Despite some experiments with on-air 4K footage, the Disney-owned series of sports channels has no plans to set up an Ultra HD channel.
After becoming one of the first to broadcast it and then getting burned on the failure of 3-D television, ESPN is holding back its bet on 4K television — the purported “the next big thing” from television set manufacturers.
Chuck Pagano, ESPN’s vice president and CTO, told via Satellite last week that despite some experiments with on-air 4K footage, the Disney-owned series of sports channels has no plans to set up a 4K Ultra HD channel for its viewers. In addition, Pagano said, there’s no demand from satellite providers like Dish and DirecTV for such a channel.
This would appear to be a blow to companies like Sony, Samsung and LG, which are aggressively pushing Ultra HD, the trade name for 4K (and someday higher resolution sets) in the marketplace. The promotions are mostly hype — since few 4K television sets have actually been sold (despite decreasing process) and the broadcasting industry has yet to set technical standards for distributing 4K content.
Sony and Red Digital/Odemax are the only companies currently delivering 4K to the home, but that’s from home servers. Everyone agrees that next-generation compression schemes such as HEVC (H.265) are required to allow live 4K to be practically delivered to the home.
Intelsat and Ericsson have demonstrated a 4K end-to-end video transmission via satellite. Intelsat’s Galaxy 13 satellite delivered a 4:2:2 10-bit, 4K Ultra-HD signal at 60fps in an experimental broadcast. The signal was encoded and decoded in real time by Ericsson using its AVP 2000 contribution encoders and RX8200 receivers.
“We can accommodate the next-generation signals as soon as broadcasters are ready to offer them,” Matthew Goldman, senior vice president of TV compression technology at Ericsson, told via Satellite. “Commercial broadcasters may not begin to procure bandwidth for 4K broadcasts until 2015, at the earliest. It could even be longer.”
Like 3-D television, Ultra HD was conceived to sell higher priced television equipment in a market where standard HD sets have become a low-cost commodity. Sony’s 55in XBR 55X900A, at $4000, is at the low end of this market, while Samsung’s 85in UN85S9AF is priced at more than $30,000. These high prices are expected, like all other electronic goods, to fall rapidly.

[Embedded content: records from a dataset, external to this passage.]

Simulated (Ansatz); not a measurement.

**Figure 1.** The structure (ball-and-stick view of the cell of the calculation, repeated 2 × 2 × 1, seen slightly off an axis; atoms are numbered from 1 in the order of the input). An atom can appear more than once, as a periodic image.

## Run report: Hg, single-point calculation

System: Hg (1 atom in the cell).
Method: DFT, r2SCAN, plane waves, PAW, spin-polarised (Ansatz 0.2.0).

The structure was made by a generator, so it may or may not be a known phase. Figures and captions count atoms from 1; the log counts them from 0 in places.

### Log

The Consumer Electronics Association (CEA), charged with promoting the technology, said Ultra HD is expected to see increased adoption as consumers become more familiar with it, manufacturers reduce prices and content providers embrace the format.
Yet, with the 3-D debacle fresh in the memory of many production companies, the slow-going process of adopting Ultra HD is understandable. Right now, almost everything is promotion. Whether buyers value it enough to spend the money will determine its ultimate fate, just as with 3DTV.